NYPD Lieutenant Gives A Weak Performance

No, not an order to clear the area. Not an order to shoot into a crowd of peaceful protesters. Not even an order to beat and arrest a reporter. But NYPD Lt. Robert Cattani of the Midtown South Precinct had one regret.

“The conditions prior to the decision to take a knee were very difficult as we were put center stage with the entire crowd chanting,” he wrote.

“I know I made the wrong decision. We didn’t know how the protesters would have reacted if we didn’t and were attempting to reduce any extra violence.”

Cattani was one of those white shirts who got down on knee to show solidarity with protesters. These were the pics that people gushed over on social media, in juxtaposition to images of militarized cops firing at crowds or pushing an old man to the ground. These were supposed to be the good cops, the more empathetic cops. Why couldn’t all cops be like Cattani?

…the cop in me wants to kick my own ass.

…horrible decision to give into a crowd of protesters’ demands.

While Cattani’s kneeling might have warmed the cold, cold hearts of the outraged, it froze the cold, cold hearts of the other outraged, his fellow cops. So he did the apologia and tried to weasel his way out.

“The conditions prior to the decision to take a knee were very difficult as we were put center stage with the entire crowd chanting,” he wrote.

“I know I made the wrong decision. We didn’t know how the protesters would have reacted if we didn’t and were attempting to reduce any extra violence.”

He was too weak, too easily influenced, to ignore the chants of the crowd?

“I thought maybe that one protester/rioter who saw it would later think twice about fighting or hurting a cop,” Cattani wrote.

“I was wrong. At least that [sic] what I told myself when we made that bad decision. I know that it was wrong and something I will be shamed and humiliated about for the rest of my life.”

It was a performance to calm the crowd to protect other cops? There are a lot of performances being played lately, by people of all views. What made Cattani kneel is unknown, but that he decided to walk it back is what matters. Cops, the people he commands and relies upon to do his job and make it home for dinner, were outraged at his action. In their view, he capitulated to the mob, he disgraced his shield by not standing with his brothers. He crossed the thin blue line.

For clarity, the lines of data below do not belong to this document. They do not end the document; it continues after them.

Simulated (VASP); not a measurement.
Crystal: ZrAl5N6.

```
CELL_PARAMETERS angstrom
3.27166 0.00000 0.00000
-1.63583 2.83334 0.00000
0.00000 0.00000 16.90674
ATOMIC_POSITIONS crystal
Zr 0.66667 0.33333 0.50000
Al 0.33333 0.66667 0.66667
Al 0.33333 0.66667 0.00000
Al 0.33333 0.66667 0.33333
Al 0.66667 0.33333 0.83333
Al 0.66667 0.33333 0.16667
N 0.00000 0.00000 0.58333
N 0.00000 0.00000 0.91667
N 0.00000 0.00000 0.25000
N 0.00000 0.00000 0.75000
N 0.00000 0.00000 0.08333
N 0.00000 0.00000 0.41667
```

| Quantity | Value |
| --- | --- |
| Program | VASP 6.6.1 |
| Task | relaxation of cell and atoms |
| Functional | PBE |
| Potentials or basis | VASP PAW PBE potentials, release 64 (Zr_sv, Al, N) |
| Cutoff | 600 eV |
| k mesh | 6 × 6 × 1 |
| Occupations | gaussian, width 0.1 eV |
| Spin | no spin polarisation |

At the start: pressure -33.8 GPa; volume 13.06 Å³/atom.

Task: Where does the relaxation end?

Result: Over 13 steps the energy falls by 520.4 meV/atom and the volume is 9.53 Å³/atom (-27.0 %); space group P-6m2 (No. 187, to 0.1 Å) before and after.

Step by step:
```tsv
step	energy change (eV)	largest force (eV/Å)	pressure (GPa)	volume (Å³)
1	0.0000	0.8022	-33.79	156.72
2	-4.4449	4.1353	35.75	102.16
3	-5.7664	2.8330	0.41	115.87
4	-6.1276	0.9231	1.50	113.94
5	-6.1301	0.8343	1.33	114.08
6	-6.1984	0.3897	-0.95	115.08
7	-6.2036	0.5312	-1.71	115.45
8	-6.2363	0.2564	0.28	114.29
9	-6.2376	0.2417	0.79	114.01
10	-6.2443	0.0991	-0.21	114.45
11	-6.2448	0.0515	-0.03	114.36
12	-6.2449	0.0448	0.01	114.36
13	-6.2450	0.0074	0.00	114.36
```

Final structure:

In the past few weeks, reaction to the murder of George Floyd could have caused cops, as a group and a culture, to have an epiphany. On the one hand, they could realize that a significant percentage of the public had enough with their commands, their use of force, their belief that they are a “them” against “us.” Cops exist because we want them to exist, we need them to exist, but that only goes so far.

When cops are perceived to be as nasty and brutish as those they were supposed to protect us against, they not only lose the public’s support, but reach a point where some are ready to go without them. Or at least, to reimagine them, whatever that ends up meaning.

As someone told me the other day, the Overton Window on cops has been dragged so far left that “defund police” has not only become acceptable discourse, but may actually happen. It was a critical observation, as this would have been a crazy notion a mere year ago, yet here we are, not only talking about it, but watching as it seems to be happening.

The other path is the one cops have historically taken, circling the wagons, union leaders screaming banalities into microphones about how they’re being treated like “thugs.” Cops can demand respect all they want, but respect has to be earned, a lesson for the unduly passionate as well. But at the moment, whatever goodwill cops have amassed over the years has been burned, squandered in a hail of tear gas, rubber bullets and images of cops taking down people doing nothing more than exercising their constitutional rights.

We see these images and are furious. They see these images and think only of how it’s the protesters’ own fault; if they don’t want to be shot, then do as they command. But what about the match that lit the flame that started the conflagration?

“We all know that a- -hole in Minneapolis was wrong,” Cattani wrote.

“Yet we don’t concede for other officers’ mistakes. I do not place blame on anyone other than myself for not standing my ground.”

For some cops, the dots don’t connect. What Derek Chauvin, “that asshole,” did in Minneapolis wasn’t markedly different than what any cop might do any day to any perp. That it ended in the death of George Floyd changed the outcome, but didn’t change what any cop might have done. A knee in the neck or back, body prone, chest to the ground, can be seen in a hundred videos, a thousand. Cops being absolutely callous toward people, citizens, their fellow human beings, refusing to talk to them like human beings, routinely calling them “motherfuckers” for no particular reason.

How did cops lose their humanity when they put on their shield? There are many theories and many reasons, but that’s for philosophers and academics to ponder. I know too many cops personally, some close friends, to buy into the simplistic cartoon character image of all cops as evil bastards. But because I know cops, I know that something changes when you put on your uniform and believe that no one gets to challenge your power.

Was Cattani too weak not to kneel or too weak not to tell his outraged brothers to get their heads out of their collective butts is unknown. But if you think you can circle the wagons and present the options as capitulate to your orders or suffer the consequences, you may have pushed people to the point where they’re ready to shut you down.

Cattani may be too weak to stand up to his fellow cops, but that doesn’t mean the public is weak enough to let you continue treat us like the enemy. You want respect? Earn it. You want dominance? Take a knee.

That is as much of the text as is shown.